Fears about what will happen to the marital assets are rampant among divorcing women. It probably doesn’t help, either, that many men confidently tell their soon-to-be ex wives that they are entitled to nothing in the divorce. Maybe they just don’t know. (To be honest, a lot of people know very little to absolutely nothing at all about divorce law in teir state.) Maybe they just want to convince you to settle for less than you’re worth; to keep you in the dark about it for as long as possible, but maybe even forever.
I can’t speak to his motivations, or the extent of his knowledge, but I can tell you that, from the moment you and your soon-to-be ex husband start on the path towards separation and divorce, you are no longer two members of the same team. You can no longer take what he says to the bank, so to speak. You should get your information elsewhere.
Now, you’re also only human. If he tells you something and it makes you feel scared or desperate, you can’t help that. But you can help what you do about it from that point forward. Do you say, “Oh, well, I guess that’s the truth,” or do you take the time to figure out what the truth really is? That part is on you. But for my part, I hope you’ll do the research because I believe there is a strong likelihood that he is completely and totally wrong. (In all likelihood, he lives in fear that you’ll realize what you’re worth!)
Anyway, for clarity’s sake, here’s a question I got recently:
My husband and I bought a house six months before we got married. It – both the mortgage and the deed – are in his name. Do I have any interest in it?

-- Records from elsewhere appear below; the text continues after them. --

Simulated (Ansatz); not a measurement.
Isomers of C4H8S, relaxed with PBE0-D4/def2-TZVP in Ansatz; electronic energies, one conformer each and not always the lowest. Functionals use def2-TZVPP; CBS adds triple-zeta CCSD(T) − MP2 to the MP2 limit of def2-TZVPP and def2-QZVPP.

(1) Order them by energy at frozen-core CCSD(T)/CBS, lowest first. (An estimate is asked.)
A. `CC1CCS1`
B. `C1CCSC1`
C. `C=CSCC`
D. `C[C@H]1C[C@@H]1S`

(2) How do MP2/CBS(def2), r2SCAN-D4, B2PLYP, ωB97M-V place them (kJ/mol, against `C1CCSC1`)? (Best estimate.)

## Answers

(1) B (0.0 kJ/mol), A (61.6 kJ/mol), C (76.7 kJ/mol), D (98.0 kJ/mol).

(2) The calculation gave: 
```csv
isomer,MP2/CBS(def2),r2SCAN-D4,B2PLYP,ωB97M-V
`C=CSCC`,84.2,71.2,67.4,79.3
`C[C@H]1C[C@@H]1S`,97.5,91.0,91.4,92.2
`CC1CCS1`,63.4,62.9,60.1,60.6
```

Let me start by saying that you likely have an interest – because nobody can read when they’re panicking and just want an answer – but let’s break it down a little bit.
In Virginia, we categorize property as either separate, marital, or hybrid. Marital property is anything earned, purchased or acquired during the marriage regardless of title. Separate property is separate, and not divisible in divorce; hybrid property is combination marital and separate property (and is partially divided, partially separated in divorce).
When it comes to dividing property, we are first going to look at the asset and see when it was purchased. In this case, the home was purchased six months before the marriage. This tells me a few things. Firstly, that there is a period of six months when your husband owned the house on his own before you married. Basically, whatever he put in prior to the marriage is his separately, including a down payment.
But what if you paid the down payment? After all, you were together, you just hadn’t yet walked down the aisle. You wanted it to be “our” home, and not just his. You maybe sole a place of your own and you rolled those proceeds into the new house that would be your marital home. Well, we can likely trace that back to you separately, too. We can see where that down payment came from, and we can attribute that back to you, usually. Money, after all, leaves traces, you know? It was in an account, it was transferred at closing, etc. We could even see the closing documents from the sale of your other piece of real property, if that’s an issue. We can trace yours, just like we can trace his, and we can attribute the appropriate separate property back to the party who contributed it.
Now, once you married, it became a marital asset. So, from that point, any mortgage payments you made, you made together (unless he was using, say, a trust fund or other separate account to make those payments). If it’s marital money – money EARNED during the marriage – then those are marital payments, even if it’s money directly from “his” paycheck.
There are still sources of money – inheritances, gifts, trust funds, personal injury settlements, etc – that are truly “separate” (and so not divisible in divorce), but for the most part the money that you’re earning is marital and is going to be divided in a divorce, including the money that you’ve earned and put towards the home.
Also, any improvements you have funded – again, as long as those improvements don’t come from a separate interest – will increase the value of the home and drive up equity, which will be divisible between the both of you.
So, long story short, just because you weren’t married when the home was purchased, or because it isn’t your name on the deed and/or mortgage, does not mean that you don’t have an interest in the home. A period of just six months is unlikely to make a big difference, anyway, because in the beginning of a new loan you end up paying the most in interest of any point in the life of a loan. Also, remember that not all of the “mortgage” payment each month is paying down the principal – you’re also covering property taxes, homeowners insurance, and more.
If your name isn’t on the mortgage and/or deed and you want to buy the house from him in the divorce, you will almost certainly have to refinance to do so, but, then again, that’s almost always the case anyway.